For the last several weeks, I have been participating in our Menu Development sessions in the kitchen at the restaurant. It all started with a casual conversation in Chef Alan's office, where he turned a negative situation I was going through personally into something positive by offering me the opportunity to come cook in the restaurant kitchen. At first, I was confused and in disbelief. I didn't think I had heard him correctly. Why would he ever open up that type of opportunity to me? I have no culinary education, nor any professional cooking experience. I am nothing but a self-taught, home "cook," who enjoys experimenting, exploring, then taking and posting photos of my creations. Whereas I had feelings of intimidation and inadequacy about working in the restaurant kitchen, Chef Alan was, and always has been, able to see and believe in the potential of others. He knew that cooking was one of my favorite hobbies, and that it was a creative outlet for me to express myself. He also wanted to learn more about Korean food and Korean cooking, which tends to be my go-to comfort food to cook. It opened a window for both of us to learn and be inspired.

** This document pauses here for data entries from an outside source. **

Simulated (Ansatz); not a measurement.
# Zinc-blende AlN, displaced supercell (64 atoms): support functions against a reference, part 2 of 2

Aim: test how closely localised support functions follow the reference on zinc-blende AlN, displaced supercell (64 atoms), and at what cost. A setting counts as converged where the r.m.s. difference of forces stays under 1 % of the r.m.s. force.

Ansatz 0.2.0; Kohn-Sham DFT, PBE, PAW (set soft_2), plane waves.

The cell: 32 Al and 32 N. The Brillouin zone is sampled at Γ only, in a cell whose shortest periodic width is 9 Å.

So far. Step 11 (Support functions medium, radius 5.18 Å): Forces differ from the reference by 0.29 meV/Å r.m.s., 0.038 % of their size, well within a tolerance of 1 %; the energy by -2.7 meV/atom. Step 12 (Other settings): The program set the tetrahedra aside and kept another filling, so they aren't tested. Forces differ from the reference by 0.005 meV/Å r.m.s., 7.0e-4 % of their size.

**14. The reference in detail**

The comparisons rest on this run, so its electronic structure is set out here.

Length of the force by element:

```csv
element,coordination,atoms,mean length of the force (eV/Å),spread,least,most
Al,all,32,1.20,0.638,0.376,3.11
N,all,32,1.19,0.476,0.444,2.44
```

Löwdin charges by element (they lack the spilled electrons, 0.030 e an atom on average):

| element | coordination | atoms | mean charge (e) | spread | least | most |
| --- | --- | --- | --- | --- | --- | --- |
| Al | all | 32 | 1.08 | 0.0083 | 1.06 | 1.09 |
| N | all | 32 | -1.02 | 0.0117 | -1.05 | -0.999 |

I was equally nervous and thrilled. I hadn't had time to cook in a while, nor had I ever cooked in a restaurant kitchen before. I would be amongst the chefs and cooks of our restaurant, cooking and feeding them. At first, I felt and acted as an amateur cook; I was the sponge, trying to learn and soak up everything I could from the kitchen cooks around me, who had more experience. Yet, a few weeks into it, Chef pulled me aside and told me that this although this was my chance to learn, it was more so my chance to teach. He put me in a position of being the “Subject Matter Expert” of Korean cuisine, and I realized that I needed to own that role, and teach everyone what I knew. It’s been refreshing to see that others are curious about what I know, and are open to me showing them.
I have always been an intrinsic learner – one who is genuinely and persistently curious, interested and wanting to know everything. When I started working at Alan Wong’s Restaurants, I was always the student. Now that I have crossed the line into management, and am no longer the newest, or even the youngest, I have a different role to play. Working at this company, and with this particular team, has stretched me beyond my comfort zones while playing with my strengths. I remind myself that there is no growth in the comfort zone, and no comfort in the growth zone. It isn’t easy to find many places or people that will believe in you, your potential, and foster versatility in this manner. I am lucky to be growing here, not only as a student - but now, also as a teacher. My greatest lesson from these last several weeks is that I must remember, “When you get, give. When you learn, teach.”